It has been a time of upheaval for the Southwest Iceland town of Grindavík (pop. 3,600), which was evacuated on November 10 amid powerful seismic activity. Earthquakes and the formation of a magma dike under the town have opened crevasses and damaged roads, homes, and infrastructure in and around Grindavík. An eruption is still considered a possibility, though the likelihood of one has diminished.
As of late November, the most likely location for an eruption is considered to be between Sýlingarfell and Hagafell mountains, northeast of Grindavík and east of Svartsengi Power Station and the Blue Lagoon. While the evacuation order remains in effect, Grindavík residents are permitted to enter the town to retrieve belongings and maintain their homes and properties. Some businesses in the town have also restarted operations.
As always, volcanic activity is difficult to predict. As the last eruptions on the Reykjanes peninsula have shown, Iceland has some of the best-monitored volcanoes in the world, but despite this, when, where, and if an eruption will occur can be difficult to say with precision, even for experts. With that warning out of the way, here’s what we know so far about the latest phase of seismic activity on the Reykjanes peninsula.

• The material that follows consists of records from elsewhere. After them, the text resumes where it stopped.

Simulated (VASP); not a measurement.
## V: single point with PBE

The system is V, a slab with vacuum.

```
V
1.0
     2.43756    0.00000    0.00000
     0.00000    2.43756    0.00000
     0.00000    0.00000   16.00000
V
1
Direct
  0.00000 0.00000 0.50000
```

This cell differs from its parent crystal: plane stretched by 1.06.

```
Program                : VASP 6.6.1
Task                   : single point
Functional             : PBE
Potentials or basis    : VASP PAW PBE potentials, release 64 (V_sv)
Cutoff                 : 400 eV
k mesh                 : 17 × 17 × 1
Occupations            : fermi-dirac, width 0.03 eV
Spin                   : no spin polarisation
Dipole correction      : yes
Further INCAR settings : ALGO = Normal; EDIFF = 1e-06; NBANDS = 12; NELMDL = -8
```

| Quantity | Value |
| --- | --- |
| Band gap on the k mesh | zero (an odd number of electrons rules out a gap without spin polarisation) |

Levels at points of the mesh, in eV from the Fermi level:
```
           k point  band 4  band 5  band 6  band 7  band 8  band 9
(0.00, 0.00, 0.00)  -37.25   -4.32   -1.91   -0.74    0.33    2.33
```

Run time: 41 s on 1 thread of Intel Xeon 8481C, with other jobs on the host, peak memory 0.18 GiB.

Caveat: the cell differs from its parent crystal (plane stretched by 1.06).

Earthquakes and uplift on Reykjanes
An earthquake swarm began on the Reykjanes peninsula on the night of October 24, 2023 just north of the town of Grindavík. On October 27, the land in the area began to rise, indicating a magma intrusion in the earth below. The intrusion was later confirmed by experts, some 4-5 kilometres [2.5-3.1 miles] below the surface of the peninsula, not far from where three eruptions have occurred over the last three years.
The magma intrusion has since grown and lengthened to stretch below the town of Grindavík and out to sea. In late November, some experts suggested that most of the magma in the intrusion had solidified, though fresh magma was still believed to be streaming in. So far, no volcanic unrest has been detected. This is the fifth time that deformation has been measured at this location since 2020. None of the previous instances resulted in an eruption.
Threat posed to Svartsengi power plant
Current data and measurements indicate that another eruption on the Reykjanes peninsula is still a possibility. Given the possible location of an eruption, there is a real danger posed to operations at Svartsengi, which is the main supplier of electricity and water to the Reykjanes peninsula. Iceland’s Parliament passed a bill on November 13 to enable the building of lava barriers around the power plant and the Blue Lagoon and construction has begun and is ahead of schedule.
Town of Grindavík
In the path of an eruption for the fourth time now, Grindavík was evacuated on the evening of November 10 according to existing evacuation plans. Residents have since been permitted to enter the town temporarily to retrieve belongings, valuables, and pets that may have been left behind. The town has experienced significant damage due to the ongoing seismic activity, including cracks in roads and buildings, damage to water and electrical infrastructure, and crevasses that have opened up throughout the town. Experts have stated that an eruption would be preceded by shallow earthquakes and volcanic unrest, which would give at least 30 minutes warning before magma broke through above ground.
The Blue Lagoon was closed on November 9, initially only until November 16. The company came under some criticism for not closing operations earlier, especially after tour operator and transit company Reykjavík Excursions ceased trips to the lagoon on November 7, citing concerns for staff and customer safety. On November 14, the closure was extended to November 30 and was later extended until December 7.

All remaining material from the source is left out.